3.3 Linear Generators

Sixteen hybrid E-TENG technologies were already proposed based on linear architectures. To harvest unidirectional vibrational energy through multiple approaches, Hu et al. [47] designed an hybrid device consisting of two hollow cubes, one fixed and another floating, each with oppositely poled magnets surrounded by a coil and with the contact surfaces containing two sliding-mode Kapton/Cu TENGs or one single contact-separation TENG between the top and bottom layers (Fig. 15a). In this last scheme, the output signals from both the TENG and EMG were in phase and could thus be constructively added. Transformers (with a working frequency of 60 Hz) were used to match the output impedance between the two power sources and adjust the output voltages to a similar level. For a matched load of 5 kΩ, the output peak voltages of the TENG, EMG and hybrid cell were of ca. 4.6 V in all of them, the currents were of 1.6 0.4 and 2.2 mA, respectively, and the corresponding power peaks of up to 7.7, 1.9 and ca. 10 mW (Fig. 15b, c). A logic operation was also demonstrated on a half-adder circuit with the hybrid cell working as both the power source and input digital signals, as well as a vibration damper with integrated energy harvesting capabilities (Fig. 15d).

A biomechanical energy-driven elastic-impact-based non-resonant hybridized generator for universal powering was developed by Rahman et al. [78]. A detailed schematic of the E-TENG is illustrated in Fig. 16a (i). It comprises a rectangular hollow tube with a wrapped around coil and a freely moveable magnetic mass-based EMG attached to two nanowire-nanofiber PTFE/nylon contact-mode-based TENGs at both ends. The coil was covered with a soft magnetic material (SMM)-based flexible flux-concentrator film (FeSiCr/Ecoflex) to increase the induced electromotive force up to 1.39 times. Under a frequency of 6 Hz and acceleration of 1 g, maximal output powers of 142.42 mW at 76 Ω and 1.21 mW at 9 MΩ were obtained for the EMG and each TENG, respectively. Three bridge rectifier integrated circuits were used to combine the electrical output of each generator resulting in a maximum measured power of 144.1 mW with a voltage of 13.15 V at a matching load resistance of 1.5 kΩ. This design was useful for several applications such as charging a storage unit, powering commercial LEDs and temperature/humidity sensors from different human motions (Fig. 16a (iii)). The generator was also able to charge a 2200 µF capacitor in ca. 20 s (Fig. 16a (ii)) and, under human motion testing, generating an optimal output power up to 131.4 mW with horizontal handshaking.

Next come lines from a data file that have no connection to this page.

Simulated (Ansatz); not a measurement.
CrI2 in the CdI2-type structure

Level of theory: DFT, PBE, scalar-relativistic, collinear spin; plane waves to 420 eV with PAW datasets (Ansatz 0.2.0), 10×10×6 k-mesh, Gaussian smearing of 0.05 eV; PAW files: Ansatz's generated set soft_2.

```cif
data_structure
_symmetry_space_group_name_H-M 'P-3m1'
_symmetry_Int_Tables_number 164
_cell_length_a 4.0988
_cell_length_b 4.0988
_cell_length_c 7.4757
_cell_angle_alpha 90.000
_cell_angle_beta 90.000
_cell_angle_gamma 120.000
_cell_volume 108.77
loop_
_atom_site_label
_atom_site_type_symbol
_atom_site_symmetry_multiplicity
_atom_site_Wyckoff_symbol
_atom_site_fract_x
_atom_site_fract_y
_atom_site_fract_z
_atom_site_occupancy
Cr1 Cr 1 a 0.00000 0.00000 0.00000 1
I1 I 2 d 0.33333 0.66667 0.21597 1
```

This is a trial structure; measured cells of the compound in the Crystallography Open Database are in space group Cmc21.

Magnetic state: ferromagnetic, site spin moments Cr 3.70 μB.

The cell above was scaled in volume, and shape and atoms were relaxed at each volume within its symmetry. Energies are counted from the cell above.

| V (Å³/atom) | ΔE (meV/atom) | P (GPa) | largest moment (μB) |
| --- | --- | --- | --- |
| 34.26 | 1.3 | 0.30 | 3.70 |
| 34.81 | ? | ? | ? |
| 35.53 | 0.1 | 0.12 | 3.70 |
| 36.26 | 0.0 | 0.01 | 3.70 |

Wu et al. [79] studied a similar hybrid energy cell for harvesting mechanical energy from one’s motion. As depicted in Fig. 16b (i, ii), it consists of an acrylic tube incorporating: an EMG that includes a floating magnet with two springs on the sides and a surrounding coil; and a contact-separation single-electrode TENG that includes a polydimethylsiloxane (PDMS) film with pyramid nanostructures (Fig. 16b (iii)) and a polyamide (PA) film. The largest output power provided by the EMG was 0.58 mW at 10 kΩ, while the TENG provided 0.25 mW at 100 MΩ. The hybrid generator was also used to directly power tens of LEDs and shown to have a better capacitor charging performance than the one obtained by individual generators under vibrations and height dropping.

A heaving point absorber-based wave hybrid energy harvester was modeled and analyzed by Saadatnia et al. [80, 81]. As shown in Fig. 17a (i, ii), the device comprises two main parts, namely a cylindrical stator and a slider. The slider is connected to a floating element buoy, such that is can be directly driven by wave force, and to a tubular permanent magnet moving inside the stator. The tubular permanent magnet EMG was designed with 12 coils wrapped around the stator. The TENG generator was based on the grating-structured free-standing TENGs with FEP/Teflon thin layers and interdigitated pairs of Cu electrodes, placed in the stator, and segmented Nylon layers, placed with the same periodicity on the slider. Using an analytical model for the dynamic response, the calculated peak OC voltage, SC current and instantaneous power density were of up to ca. 2 V, 60 mA and 210 W m⁻³ at 40 Ω for the EMG and 100 V, 20 µA and 115 W m⁻³ at 10 MΩ, for the TENG (Fig. 17a (iii, iv)). The hybrid harvester performance was also systematically explored using the irregular conditions of water waves.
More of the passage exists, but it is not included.